Ok.. well 2 weeks almost.

Honestly I almost wonder if it wasn't better for me to be away from the boards and not really spending time dwelling on WW, my circumstances, or anything else.

I am glad to have this place though to go and vent and get it out in a somewhat constructive way.

Lots of things have happened, but then again not much has changed. To my knowledge WW has not yet visited with the evaluator and I have now met with her twice. The evaluator indicated there were some difficulties scheduling with her. I'm not sure what that's about, but we all have our priorities I suppose.
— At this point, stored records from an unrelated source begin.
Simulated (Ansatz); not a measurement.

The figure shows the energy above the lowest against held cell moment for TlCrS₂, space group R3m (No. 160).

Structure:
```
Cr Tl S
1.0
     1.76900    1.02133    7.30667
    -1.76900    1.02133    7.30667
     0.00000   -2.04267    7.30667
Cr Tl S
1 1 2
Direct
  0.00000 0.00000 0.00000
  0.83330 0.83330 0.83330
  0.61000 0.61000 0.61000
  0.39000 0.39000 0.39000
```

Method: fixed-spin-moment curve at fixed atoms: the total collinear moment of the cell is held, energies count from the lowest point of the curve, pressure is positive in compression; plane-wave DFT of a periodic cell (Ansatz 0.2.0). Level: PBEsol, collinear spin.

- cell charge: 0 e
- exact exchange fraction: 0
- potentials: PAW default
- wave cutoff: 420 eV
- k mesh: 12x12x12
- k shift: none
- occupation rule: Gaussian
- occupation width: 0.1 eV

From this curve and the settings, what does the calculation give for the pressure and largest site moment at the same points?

The second visit went pretty well, she had some specific questions about my childhood, parenting style, values etc.. and basically went through my growing up, and spent some time discussing some of the rough changes in my life through the end of high school and beginning of college. I actually really enjoyed the conversation as she took an interesting vantage point and drew some conclusions about that really rough patch of my life that I think may help me understand it and put it better into perspective.. was kind of interesting to walk away from a visit with someone evaluating me for custody of my son and learning a few new things about myself. I really like my evaluator by the way.. she's tops.. very perceptive, and very on top of what she does. I know that she will make a very well thought out evaluation, which I believe at least will bode well for me and DS.

In my daily life though things have been BUSY.. it's difficult even to find time for sleep sometimes. DD is just so busy, as we wrapped up her middle school swim season.. the community swim club is year round though and still going 3 nights a week.. but we've dove right into volleyball and softball, not to mention all her student council and honor society stuff going on this time of year. Have I mentioned lately that I've got some FANTABULOUS kids? I'm so proud of them.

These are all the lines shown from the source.